Visual effects are a big part of films today and have more significance to films than people tend to realize. One person that talks about this topic is Stephen Prince in his book called Digital Visual Effects In Cinema. Prince says “I will have much to say about the compatibility of visual effects with cinematic realism. Indeed, in numerous ways visual effects provide filmmakers with avenues toward realism, provided the category of realism is expanded from the precondition of live-action filming and image spaces that are created and treated holistically” (Prince, 2). Prince talks about films using special effects to create “imaginary worlds” and certain movies that show that is theLord of the Rings trilogy. The battle of middle Earth is something that has been greatly assisted by special effects and before the Peter Jackson Lord of the Rings films this fictitious battle readers of the Lord of the Rings novels would have to use their minds to create an image of how this battle would be. Prince talks about how “narrative cinema has rarely respected unity of space as a basis for realism—except in the constructed manner achieved by such devices as continuity editing and selective framing with the camera” (Prince, 52). Just the way a filmmaker can make utilize special effects and editing can allow a fiction film or a Science-fiction film seem somewhat real.

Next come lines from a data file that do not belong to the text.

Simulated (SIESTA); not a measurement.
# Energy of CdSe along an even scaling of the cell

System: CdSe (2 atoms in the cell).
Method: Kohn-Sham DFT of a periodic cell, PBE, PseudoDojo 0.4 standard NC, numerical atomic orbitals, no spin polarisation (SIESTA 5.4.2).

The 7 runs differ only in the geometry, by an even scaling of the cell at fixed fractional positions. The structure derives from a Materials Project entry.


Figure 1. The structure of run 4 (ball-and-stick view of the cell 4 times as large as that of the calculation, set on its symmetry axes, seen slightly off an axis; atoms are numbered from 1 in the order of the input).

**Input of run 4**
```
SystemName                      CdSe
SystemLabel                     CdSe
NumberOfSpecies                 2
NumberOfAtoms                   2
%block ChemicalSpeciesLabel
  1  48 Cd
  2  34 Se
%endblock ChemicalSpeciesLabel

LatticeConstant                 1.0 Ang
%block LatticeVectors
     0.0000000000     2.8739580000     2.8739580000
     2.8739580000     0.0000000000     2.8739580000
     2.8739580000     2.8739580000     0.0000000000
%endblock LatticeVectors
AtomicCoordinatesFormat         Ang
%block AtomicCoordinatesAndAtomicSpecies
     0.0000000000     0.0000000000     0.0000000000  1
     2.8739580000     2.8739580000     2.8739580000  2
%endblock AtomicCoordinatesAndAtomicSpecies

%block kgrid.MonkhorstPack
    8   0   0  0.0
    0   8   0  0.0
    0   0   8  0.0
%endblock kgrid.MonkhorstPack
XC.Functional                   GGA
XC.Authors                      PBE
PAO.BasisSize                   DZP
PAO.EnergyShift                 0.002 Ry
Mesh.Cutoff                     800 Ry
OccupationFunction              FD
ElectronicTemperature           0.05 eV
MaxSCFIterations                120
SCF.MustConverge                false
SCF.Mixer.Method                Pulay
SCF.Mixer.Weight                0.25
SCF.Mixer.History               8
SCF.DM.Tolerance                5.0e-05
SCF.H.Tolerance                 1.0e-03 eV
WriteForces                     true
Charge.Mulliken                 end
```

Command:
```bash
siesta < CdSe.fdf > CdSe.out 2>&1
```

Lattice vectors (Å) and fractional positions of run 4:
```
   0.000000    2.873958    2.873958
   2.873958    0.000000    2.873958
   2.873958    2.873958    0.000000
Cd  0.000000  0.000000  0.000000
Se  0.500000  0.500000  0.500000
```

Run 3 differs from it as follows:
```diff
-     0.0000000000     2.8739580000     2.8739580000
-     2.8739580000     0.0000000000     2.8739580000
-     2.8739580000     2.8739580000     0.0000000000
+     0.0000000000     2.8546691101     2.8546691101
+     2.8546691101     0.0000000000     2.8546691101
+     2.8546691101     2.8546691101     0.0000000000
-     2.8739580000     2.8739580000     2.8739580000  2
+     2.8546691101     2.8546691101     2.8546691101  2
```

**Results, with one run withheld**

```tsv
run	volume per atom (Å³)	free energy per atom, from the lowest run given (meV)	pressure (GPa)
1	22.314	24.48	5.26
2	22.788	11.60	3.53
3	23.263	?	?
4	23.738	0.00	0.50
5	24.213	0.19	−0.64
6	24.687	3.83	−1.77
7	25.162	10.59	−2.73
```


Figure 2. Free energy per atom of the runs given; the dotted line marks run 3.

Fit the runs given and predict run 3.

Peter Jackson with his usage of one particular character in the Lord of the Rings known as Gollum makes the audience feel at times like they are watching two characters because of his counterpart Smeagol. Prince talks about the character Gollum and his series of soliloquies that occur throughout the Lord of the Rings films. Prince mentions how “Jackson films some within a single take, while covering others by cutting between the dueling personalities as if they were two separate beings… uses shot-reverse-shot cutting to separate them, and the alternating compositions serve to emphasize the difference in eye and facial animation” (Prince, 132). It is amazing how Jackson did some of the Gollum and Smeagol sequences in one single take, especially since both of them make very different facial expressions throughout the films. One has to appreciate how good the soliloquies were done since “most of the soliloquy is filmed in extreme close-up, it is wholly dependent on the quality and conviction of the digital performance” (Prince, 133). This is when we as moviegoers or critiques can appreciate the greatness of special effects and their wide range of flexibility in key story plot roles within films like Lord of the Rings. “Gollum is the trilogy’s most memorable creation, the one that arguably affects audiences most deeply. Visual effects artists, as well, were impressed” (Prince, 134). The effort put into maximizing the full potential of the available special effects for a film truly pay off when the fans of the film truly show appreciation for the sequences of where these effects were used like for Gollum.
Peter Jackson’s films make such excellent use of special effects and the scene above From King Kong (2005) is a perfect example of it. I would never imagine how much effort was put into making the scene where King Kong fights the T-Rex’s after reading what Prince reveals about what went into this scene. “Its elements were composed of Watts as the live-action element filmed against bluescreen, Kong and the T-Rex as CG elements, CG foliage in the foreground, and a digital matte painting representing the distant mountains” (Prince, 64). What’s interesting is as Watts was shot on bluescreen, the CG characters and environment hadn’t been built yet and the lighting on Watts seemed to have failed to pair with “what was subsequently created for the CG elements” due to lighting (Prince, 64). The solution found was to relight Watts as a digital figure and this is common with special effects (Prince, 65). A similar solution was applied in a scene from Lord of the Rings the Two Towers (2002) when Gandalf arrives at the battle of Helms Deep. He is seen marching down a hill with the army of Rohan behind him and in the making of the film they reveal that the Gandalf figure leading the army is digitized and the real Ian Murray McKellen wasn’t in the entire scene.
Prince, Stephen. Digital Visual Effects in Cinema: The Seduction of Reality. New Brunswick, NJ: Rutgers UP, 2012. Print.